Montesinos, and hundreds of others, are facing 79 separate indictments in one of the biggest series of corruption trials ever mounted. On this day, Montesnios watches stoically in a brown suede jacket as the presiding judge talks with defense lawyers who are about to question a witness. It's just part of a huge crackdown on corruption.

"We have generals, head of the armed forces, colonels, high level media owners, electoral officials, some businesspeople," says Bowen. "I think you could probably say that these 1400 or 1500 people implicated in the Montesinos network cover the entire gamut of Peruvian society."

Montesinos' videos have been invaluable to prosecutors, so it's puzzling why he made such a potentially damaging body of evidence to begin with. Some experts say the videos fed Montesinos' addiction to power and his belief that he would never be caught.

Stanford professor John McMillan says another reason was simple bookkeeping.

"He's got 1600 people at least that he's bribing," says McMillan. "You can't keep this in your head. You need records."

Some of the videos reveal not just Monteinos' deals with Peruvians but his warm relations with the CIA . In one, Montesinos throws a party for the departing CIA station chief. In spite of this relationship, U.S. officials say they were as surprised as anyone by the scale of Montesinos' corruption when the videos came to light. But Peruvian journalist Gustavo Gorriti says the US should have known what Montesinos was up to, in part because reporters were writing about it.

"They decided not to know," says Gorriti, referring to U.S. officials. "Not to look into the matter deeply to try to look the other way and they were very efficient at that. 'Don't ask, don't tell' and they didn't ask but they were told and that's the interesting thing."

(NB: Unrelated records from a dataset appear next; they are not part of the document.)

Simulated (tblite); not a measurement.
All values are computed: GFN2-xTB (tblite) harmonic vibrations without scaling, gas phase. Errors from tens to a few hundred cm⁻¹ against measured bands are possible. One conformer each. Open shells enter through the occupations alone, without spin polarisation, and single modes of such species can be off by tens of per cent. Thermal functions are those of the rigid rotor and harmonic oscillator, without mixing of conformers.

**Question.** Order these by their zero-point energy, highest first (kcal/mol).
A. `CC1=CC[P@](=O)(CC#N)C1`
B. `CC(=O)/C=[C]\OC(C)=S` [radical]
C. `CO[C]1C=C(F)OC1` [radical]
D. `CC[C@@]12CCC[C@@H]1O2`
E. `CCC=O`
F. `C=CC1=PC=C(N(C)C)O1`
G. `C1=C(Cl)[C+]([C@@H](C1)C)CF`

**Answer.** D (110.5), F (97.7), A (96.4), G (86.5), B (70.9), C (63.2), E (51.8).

Montesinos has been convicted on some, lesser charges but the big trials lie ahead. The mass corruption has left many people deeply suspicious of Peru's new, democratically elected government and the country is again facing turmoil. Still, Peter Eigen of Transparency International sees a silver lining in cases like Montesinos' that garner huge publicity.

"There seems to be the perception now that there's more corruption than before, but I would say society is simply more vigilant," says Eigen. "And therefore there is an attempt to flush out misbehavior in the public sector and in the private sector. People simply do not trust their elites anymore."